The event table is a new table for JeDi which keeps track of progress of job at event level. We are planning to use the table for the even server and event-level job splitting. Here is the first result of the performance test for the event table. The table was created in INTR with the following schema:
NOT NULL NUMBER(11)
NOT NULL NUMBER(11)
NOT NULL NUMBER(10)
where PANDAID and FILEID are IDs in job and file tables, JOB_PROCESSID is ID for a subprocess, DEF_MIN_EVENTID and DEF_MAX_EVENTID define the range of events for the subprocess, and PROCESSED_UPTO_EVENTID represents how many events are
done so far. The primary key is the combination of PANDAID, FILEID, and JOB_PROCESSID. The table physical layout is range-partitioned based on PandaID. The table is index-organized but also partitioned, which is handy for avoiding row-by-row deletion and tree fragmentation. Now each partition will fit 1 million PandaIDs.
The idea of the event server is shown in Fig.1.
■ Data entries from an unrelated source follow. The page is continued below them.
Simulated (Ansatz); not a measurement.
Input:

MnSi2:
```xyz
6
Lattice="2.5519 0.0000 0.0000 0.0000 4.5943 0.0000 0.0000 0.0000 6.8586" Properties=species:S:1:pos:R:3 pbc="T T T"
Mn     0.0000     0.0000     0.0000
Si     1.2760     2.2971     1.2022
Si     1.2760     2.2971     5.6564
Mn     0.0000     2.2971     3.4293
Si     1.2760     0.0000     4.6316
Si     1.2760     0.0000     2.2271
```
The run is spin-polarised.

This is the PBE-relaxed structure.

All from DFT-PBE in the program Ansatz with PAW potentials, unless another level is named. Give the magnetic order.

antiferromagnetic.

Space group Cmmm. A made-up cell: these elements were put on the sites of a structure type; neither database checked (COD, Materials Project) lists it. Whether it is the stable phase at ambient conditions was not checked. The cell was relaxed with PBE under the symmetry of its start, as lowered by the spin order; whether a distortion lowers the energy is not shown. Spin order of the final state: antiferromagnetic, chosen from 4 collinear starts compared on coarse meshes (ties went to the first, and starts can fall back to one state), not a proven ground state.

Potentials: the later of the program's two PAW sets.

|Figure 1. A schematic view of the event server|
In the event server scheme, multiple pilots process the same job and file in parallel, but each of them takes care of only a different range of events. When the panda server receives a request from a pilot, the panda server sends a range of events (e.g., DEF_MIN_EVENTID=0 and DEF_MAX_EVENTID=99) to the pilot together with job specification and one record is inserted to the event table. The pilot sends heartbeat at every N events processed, so that PROCESSED_UPTO_EVENTID of the record is updated in the event table. When another pilot comes, the panda server scans the event table, and sends a new range of events (e.g., DEF_MIN_EVENTID=100 and DEF_MAX_EVENTID=299) to the pilot if there are events remaining for the job and file.
A script was implemented to emulate interactions between the panda server and the database. The script spawned 5000 child processes and 1000 jobs were processed in parallel, i.e., 5 child processes were used for one job. Each child process sends heartbeat every 2 sec. The script processed roughly 0.4 million jobs per day, which corresponds to the half of the number of jobs processed per day in the current system. Note that INTR is hosted by a low performance machine since it is a testbed and not all jobs will use the event server scheme. Although the result might be acceptable, we will continue stress tests to see if further optimization is possible.